South Carolina conservation proposal recognizes incentive problem

December 04, 2012 | By CHRISTINA MARTIN

South Carolina’s legislature is looking for ways to protect its wetlands from development by increasing a deed tax to fund the purchase of development rights to vital wetlands. Although problematic in other ways, such an approach is preferable to the government’s usual tactic of increasing regulations on private property owners, not only because it recognizes where the cost of conservation efforts should lie, but also because it has better incentives.

Wetlands have numerous benefits to the environment, providing wildlife habitat, purifying polluted waters, and soaking up floodwaters. Such benefits serve society as a whole, offering little to the individual property owners other than legal obstacles to using their property. These obstacles can create an incentive for property owners to destroy wetlands without alerting the government. In fact, the EPA recently went after several South Carolina property owners for illegal actions that range from removing beaver dams (to allow a recently created wetland to dry up) to clearing and filling 26 acres of wetlands. If the government would provide incentives to keep and protect such land, perhaps such incidents would become rare.

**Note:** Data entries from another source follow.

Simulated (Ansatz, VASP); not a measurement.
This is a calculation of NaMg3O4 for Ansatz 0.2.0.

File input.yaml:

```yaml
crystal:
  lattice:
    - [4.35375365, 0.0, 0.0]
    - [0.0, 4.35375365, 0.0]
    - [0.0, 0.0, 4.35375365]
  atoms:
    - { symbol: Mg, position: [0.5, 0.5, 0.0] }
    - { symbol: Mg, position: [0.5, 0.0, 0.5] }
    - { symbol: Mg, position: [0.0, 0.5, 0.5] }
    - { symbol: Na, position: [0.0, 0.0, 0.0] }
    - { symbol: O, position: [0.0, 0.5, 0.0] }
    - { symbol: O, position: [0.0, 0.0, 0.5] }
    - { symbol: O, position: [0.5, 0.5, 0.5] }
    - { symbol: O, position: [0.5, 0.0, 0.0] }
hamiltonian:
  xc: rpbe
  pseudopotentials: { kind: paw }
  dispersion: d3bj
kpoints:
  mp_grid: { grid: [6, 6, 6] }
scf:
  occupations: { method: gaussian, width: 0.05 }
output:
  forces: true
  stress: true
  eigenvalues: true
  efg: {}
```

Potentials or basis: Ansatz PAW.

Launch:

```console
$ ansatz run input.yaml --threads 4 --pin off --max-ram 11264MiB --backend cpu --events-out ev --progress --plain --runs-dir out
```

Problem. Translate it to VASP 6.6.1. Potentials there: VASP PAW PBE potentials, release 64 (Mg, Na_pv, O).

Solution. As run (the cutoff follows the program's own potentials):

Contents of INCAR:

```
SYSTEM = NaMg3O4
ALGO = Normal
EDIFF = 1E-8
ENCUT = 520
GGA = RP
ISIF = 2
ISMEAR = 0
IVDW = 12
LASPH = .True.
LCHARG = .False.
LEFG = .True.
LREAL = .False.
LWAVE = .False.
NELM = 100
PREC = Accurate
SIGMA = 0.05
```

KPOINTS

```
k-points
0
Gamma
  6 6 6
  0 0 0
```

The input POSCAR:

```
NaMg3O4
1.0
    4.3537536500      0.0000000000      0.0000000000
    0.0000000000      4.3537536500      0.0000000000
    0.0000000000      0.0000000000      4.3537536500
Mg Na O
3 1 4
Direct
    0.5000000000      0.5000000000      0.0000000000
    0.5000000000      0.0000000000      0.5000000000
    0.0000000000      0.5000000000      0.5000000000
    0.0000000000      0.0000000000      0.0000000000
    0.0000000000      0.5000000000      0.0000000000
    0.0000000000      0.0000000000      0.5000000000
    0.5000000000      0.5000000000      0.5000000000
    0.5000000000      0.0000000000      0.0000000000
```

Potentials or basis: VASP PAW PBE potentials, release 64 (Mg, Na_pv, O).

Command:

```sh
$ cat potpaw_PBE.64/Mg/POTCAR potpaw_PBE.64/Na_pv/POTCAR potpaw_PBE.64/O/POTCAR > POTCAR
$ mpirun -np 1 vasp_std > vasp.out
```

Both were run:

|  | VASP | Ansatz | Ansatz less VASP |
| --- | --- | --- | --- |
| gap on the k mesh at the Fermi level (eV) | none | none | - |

Perverse incentives are often even worse where environmental regulations are more severe. Consider the Endangered Species Act, which in many documented cases has induced property owners to preemptively destroy critical habitat for various endangered or threatened species. For example, a 2003 study found that landowners in North Carolina, even at risk of violating ESA restrictions, prematurely harvested timber in order to make their land inhospitable for an endangered woodpecker. These landowners were not unusually hateful toward the environment, rather they feared the potentially exorbitant costs that even one woodpecker colony could incur.

Such harsh restrictions on individuals’ ability to use their property not only create perverse incentives, but they are also unfair. The Constitution’s Takings Clause is “designed to bar Government from forcing some people alone to bear public burdens which, in all fairness and justice, should be borne by the public as a whole.” Armstrong v. United States. Wetlands and species preservation benefit the public as a whole, but frequently individual property owners pay a disproportionately high price under land use restrictions. Accordingly, states and the federal government should reconsider existing environmental laws and follow the example laid out in the South Carolina proposal, dropping the stick and picking up the carrot.